How Mary Roach Stopped Having a Job
I read a lot of books, averaging one or two every week. Two books that I very much enjoyed had nothing to do with business, productivity, innovation, or other work-related topics. Both are by the witty and gregarious Mary Roach (left, photo by Phyllis Christopher,) Stiff: The Curious Lives of Human Cadavers and Spook: Science Tackles the Afterlife
. I’d spotted Stiff cleverly placed on an end-cap at Borders, the other I sought out because the writing and topic of the first one were so engaging.
As a columnist and book author, Mary’s career demonstrates the principles that we advocate through the articles in this magazine. Fortunately, Mary is so approachable that my request for an interview was promptly granted. I was very pleased at the opportunity and the results. I share that interview with you now.
Never Another Job: So, you haven’t had an office job since 1985. What was the last one you had?
Mary Roach: I worked half-time doing PR for the San Francisco Zoological Society. The best part of this job was that the office was in a trailer on zoo grounds, right next to Gorilla World. Given the sort of primates one usually has to deal with in PR jobs, I was pretty happy with my situation there by the gorillas. I wrote articles for the zoo membership magazine. I can still remember this one story about the experimental use of a laser scalpel to remove a plantar wart from the foot of one of the elephants. I watched the operation. The wart was as big as my head. It took the guy hours. This was my idea of a fun job and still sort of is.

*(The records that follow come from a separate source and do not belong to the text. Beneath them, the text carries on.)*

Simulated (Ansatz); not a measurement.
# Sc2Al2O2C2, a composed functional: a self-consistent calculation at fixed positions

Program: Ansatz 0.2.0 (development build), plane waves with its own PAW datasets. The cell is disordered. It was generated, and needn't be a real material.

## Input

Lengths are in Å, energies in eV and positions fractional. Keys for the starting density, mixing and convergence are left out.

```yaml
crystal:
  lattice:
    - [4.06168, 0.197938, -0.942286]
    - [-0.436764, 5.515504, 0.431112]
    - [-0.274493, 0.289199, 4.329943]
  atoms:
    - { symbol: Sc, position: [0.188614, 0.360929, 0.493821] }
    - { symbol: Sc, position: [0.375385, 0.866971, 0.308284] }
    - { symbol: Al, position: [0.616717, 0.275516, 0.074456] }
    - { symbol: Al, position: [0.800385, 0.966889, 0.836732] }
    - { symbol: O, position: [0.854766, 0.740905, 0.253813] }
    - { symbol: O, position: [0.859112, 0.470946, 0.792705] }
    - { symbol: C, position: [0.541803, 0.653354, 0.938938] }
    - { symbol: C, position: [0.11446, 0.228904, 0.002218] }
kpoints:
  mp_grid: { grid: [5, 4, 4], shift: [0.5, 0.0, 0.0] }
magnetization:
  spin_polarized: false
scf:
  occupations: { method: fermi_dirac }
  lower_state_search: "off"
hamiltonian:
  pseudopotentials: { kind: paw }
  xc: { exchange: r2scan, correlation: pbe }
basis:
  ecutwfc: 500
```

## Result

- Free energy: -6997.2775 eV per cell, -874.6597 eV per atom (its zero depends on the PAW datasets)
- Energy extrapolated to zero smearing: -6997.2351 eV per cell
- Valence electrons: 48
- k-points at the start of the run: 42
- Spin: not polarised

NAJ: What motivated you to move to freelancing?
MR: What happened is that the job went from part-time to full-time, and I didn’t want to work full-time on staff anywhere. I’d been freelancing part-time, doing stories for the Sunday magazine of the SF Examiner newspaper, and didn’t want to give that up. So I quit. I would have preferred to hang on to the job a bit longer, but they wouldn’t let me.
NAJ: How did your mom (or dad, or favorite uncle, or¦) react?
MR: My parents didn’t care. I was of that generation where you just sort of checked in with your parents once or twice a year. Nothing I ever did really made much sense to my mother. She just wanted me to get married, go to church, have children, and the rest was irrelevant. I do recall some giddiness when a piece of mine was reprinted in Reader’s Digest.
The only person who really questioned my sanity was me. I have distinct memories of sitting on my living room floor, having no assignments, trying to work up my nerve to call an editor about a query I’d sent, and going, “What the fuck was I thinking, quitting my job??
NAJ: Have you had any moments of sheer despair where you wanted to just go get a steady paycheck again? If so, would you describe one in characteristically witty fashion?
MR: No, actually. Freelancing is/was a dream. It allowed me to travel all over the world, make my own hours, be creative, choose the things I do and the people I work with. The occasional financial panic was always worth it.
NAJ: How did you handle the shift from articles to books?
MR: With utter glee. Books are wonderfully freeing. With books, you are the product, and you are left alone to do what you want to do (and then pray that they like it). With magazines, the magazine is the product — not you. So you have to conform to the tone of the publication, the concerns of the advertisers, the interests of the readership, the editor’s quirks.
Financially the shift was untroubled. I got a nice advance for Stiff.
NAJ: Now that you’re writing books, do you still write articles?
MR: Occasionally. I write them as part of the publicity process. I’ll do something on a similar topic that will run at the same time the book comes out. Right now, I’m in between books and am doing some magazine pieces (for Outside and for National Geographic.)
NAJ: Beyond your writing, do you dabble (or more) in other kinds of work, whether volunteer or paid?
MR: Nope. I’m completely incompetent in all other fields.
NAJ: Do you have anything you want to say to the American Idol contestant who shares your name and interferes with Google searches about you?
MR: Please abandon your website at once. I need the URL.
NAJ: Your next book is tentatively titled Bonk: Sex in the Laboratory and due out in Spring, 2008. Explain if you will the connection between sex research and being quarantined as part of a visit to a swine farm.
MR: I am leaving this to your imagination. You will have to buy the book to find out!
Mary Roach is the author of the New York Times bestsellers Stiff: The Curious Lives of Human Cadavers and Spook: Science Tackles the Afterlife. Stiff was a 2003 American Library Association Alex Award winner, and Spook was a 2005 New York Times Notable Book. Mary has written for Outside, Wired, New Scientist, The New York Times Magazine, and NPR’s “All Things Considered.” She is a Frequent Contributor at the New York Times Book Review, a former columnist for Salon.com and a Contributing Editor at the science magazine Discover.